Supreme Court Agrees to Hear Challenge to Consumer Bureau’s Authority
WASHINGTON – The Supreme Court agreed Friday to wade into a politically charged dispute over whether the Consumer Financial Protection Bureau, created in the wake of the 2008 financial crisis, is constitutional.
The justices will be reviewing an appeals court decision that upheld the structure of the watchdog agency, but the Trump administration, among others, contends the bureau is unlawfully autonomous.
The CFPB was created as part of the Dodd-Frank legislation in response to the financial crisis.
But Seila Law LLC, the California law firm that is the named petitioner in the case says the structure of the bureau violates the separation of powers.
“The Constitution empowers the President to keep federal officers accountable by removing them from office,” the law firm’s writ of certiorari states. “While in limited circumstances the Court has upheld the constitutionality of certain multi-member ‘independent’ agencies, whose leading officers the President can remove only for cause, the Court has never upheld the constitutionality of an independent agency that exercises significant executive authority and is headed by a single person.
“In 2010, Congress created just such an agency: the CFPB,” the brief continues. “Headed by a single director removable only for cause, the CFPB possesses substantial executive authority, including the power to implement and enforce 19 federal consumer-protection statutes.”
The Justice Department has already taken the position the separation of powers question presented by the law firm is “important” and “warrants this Court’s review in an appropriate case.”

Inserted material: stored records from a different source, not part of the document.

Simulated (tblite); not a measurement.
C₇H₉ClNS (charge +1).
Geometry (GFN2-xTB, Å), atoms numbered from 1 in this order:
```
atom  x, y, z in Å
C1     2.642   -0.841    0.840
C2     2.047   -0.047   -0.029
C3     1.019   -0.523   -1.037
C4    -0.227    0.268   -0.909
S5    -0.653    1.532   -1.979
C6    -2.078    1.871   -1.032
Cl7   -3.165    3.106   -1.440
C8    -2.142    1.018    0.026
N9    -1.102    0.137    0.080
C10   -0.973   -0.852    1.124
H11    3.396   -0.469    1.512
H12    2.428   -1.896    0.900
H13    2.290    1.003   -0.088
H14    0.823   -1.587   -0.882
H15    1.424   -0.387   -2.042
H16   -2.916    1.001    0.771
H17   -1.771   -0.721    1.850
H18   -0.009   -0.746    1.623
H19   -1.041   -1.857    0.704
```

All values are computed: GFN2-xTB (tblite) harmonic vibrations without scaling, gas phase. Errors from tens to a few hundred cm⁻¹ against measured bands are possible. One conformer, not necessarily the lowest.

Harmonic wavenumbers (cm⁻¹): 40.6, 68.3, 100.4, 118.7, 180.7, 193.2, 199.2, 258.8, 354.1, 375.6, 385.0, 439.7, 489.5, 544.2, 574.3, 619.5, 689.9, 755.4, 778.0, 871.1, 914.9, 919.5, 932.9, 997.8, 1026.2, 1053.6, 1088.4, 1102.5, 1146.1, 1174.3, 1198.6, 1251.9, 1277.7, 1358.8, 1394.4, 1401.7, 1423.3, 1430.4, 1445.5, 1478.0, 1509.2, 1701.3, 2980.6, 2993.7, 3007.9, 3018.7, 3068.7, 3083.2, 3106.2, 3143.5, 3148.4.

Although the justices did not explain their rationale for taking up the case, they did ask that all sides in the case brief and prepare to argue an additional question: Whether, if the Consumer Financial Protection Bureau is found unconstitutional on the basis of the separation of powers, can it be severed from the Dodd-Frank Act?
The U.S. Chamber of Commerce, Cato Institute, Southeastern Legal Foundation, state of Texas and a group of separation of powers scholars are among those who have filed briefs in the case.